In an edition titled “InfoBytes” released recently, the publication has clarified that in the new model, all Kenyan students who sat their Kenya Certificate of Secondary Education (KCSE) from 2022 onwards and qualified for placement through Kenya Universities and Colleges Central Placement Service (KUCCPS) are eligible for government scholarship and loans.

However, the level of funding is student-centred and is allocated according to their financial needs classified into; vulnerable, extremely needy, needy and less needy.

A vulnerable student will get an 82 per cent scholarship and 18 per cent loan of the cost of the programme. An extremely needy learner will get 70 per cent scholarship and 30 per cent loan of the cost of the course while a needy learner will get 53 per cent scholarship, 40 per cent loan and s7 per cent of the cost will be met by the household.

Lastly, a less needy learner will get 38 per cent scholarship, 55 per cent loan and seven per cent of the cost of the course will be met by the family.

The new funding framework seeks to offer students whose households are at the bottom of the pyramid equal opportunity in accessing university education as well as technical training.

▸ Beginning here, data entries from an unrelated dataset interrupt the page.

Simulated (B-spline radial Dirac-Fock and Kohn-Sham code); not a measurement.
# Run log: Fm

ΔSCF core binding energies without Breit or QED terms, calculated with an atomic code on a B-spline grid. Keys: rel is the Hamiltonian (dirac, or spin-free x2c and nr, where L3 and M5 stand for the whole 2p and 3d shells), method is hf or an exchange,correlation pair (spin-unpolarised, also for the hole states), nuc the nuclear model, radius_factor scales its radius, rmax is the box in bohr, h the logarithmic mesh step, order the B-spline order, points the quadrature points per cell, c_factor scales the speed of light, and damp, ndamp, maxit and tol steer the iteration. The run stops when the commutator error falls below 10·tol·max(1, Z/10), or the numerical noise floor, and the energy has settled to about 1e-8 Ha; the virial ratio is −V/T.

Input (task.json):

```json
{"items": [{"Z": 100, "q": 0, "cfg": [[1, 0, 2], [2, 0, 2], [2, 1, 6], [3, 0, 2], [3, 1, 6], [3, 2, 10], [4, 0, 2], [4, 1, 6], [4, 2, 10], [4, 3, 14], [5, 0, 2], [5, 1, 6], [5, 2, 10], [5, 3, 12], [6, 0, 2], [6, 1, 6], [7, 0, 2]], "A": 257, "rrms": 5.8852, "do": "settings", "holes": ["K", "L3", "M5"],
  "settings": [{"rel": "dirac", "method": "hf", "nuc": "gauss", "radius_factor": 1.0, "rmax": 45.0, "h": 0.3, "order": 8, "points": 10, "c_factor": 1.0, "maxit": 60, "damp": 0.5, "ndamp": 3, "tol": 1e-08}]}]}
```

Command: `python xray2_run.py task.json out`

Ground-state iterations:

“It is expected that the government will be able to determine the needs of the various households and fund them appropriately,” KYEB noted.

A Means Testing Instrument (MTI) will be applied to scientifically assess students’ financial needs by assigning points and clustering them into different categories, unlike the previous model that used the Differentiated Unit Cost (DUC) criteria where tuition fees were paid to universities.

In the model, students from rich backgrounds will get more loans than scholarships, while the less able will get more scholarships than loans.

Notably, while the Universities Fund (UF) primarily provides scholarships, the Higher Education Loans Board (HELB) offers loans and bursaries.

This means that being placed in an institution of higher learning doesn’t automatically make a student a government-sponsored student, so they must apply for scholarships and loans to access financial assistance.

According to reports, funds will be disbursed directly to the university or college where the applicant is undertaking their studies after students are admitted.

“Disbursement of scholarship and loan funds will be done to the various universities which have different opening dates,” read part of the publication.

The scholarship is based on the actual cost of the programme and the student’s financial needs, whether pursuing an undergraduate, diploma, craft certificate or artisan course at one of the accredited public universities or TVET colleges.

Furthermore, students will be required to submit an application every year for the course duration to get government scholarships.

In case of unsuccessful scholarship applications or if an individual is not satisfied with the amount given, he or she may appeal or request a review of their award.

However, if a student is fully funded by another agency, individual or institution, the government cannot provide a scholarship to them to curb over-funding.

Initially, underage students were to be awarded scholarships only as they waited to apply for loans when they hit 18 but they can now apply for both.

Students who do faculty or college transfers can still benefit from subsequent funding. Their student profiles will be continuously updated to reflect changes. That means, if one decides to change their programme, the money will follow them to where they are going.

Students without internet access can receive assistance with their funding applications at their nearest Huduma Centre in efforts to ensure that lack of internet does not hinder access to financial support.

Students placed in private universities are only eligible for loans based on their level of need. The government will avail both scholarships and loans for 130,485 students in public universities and 9,662 in private universities will get loans only.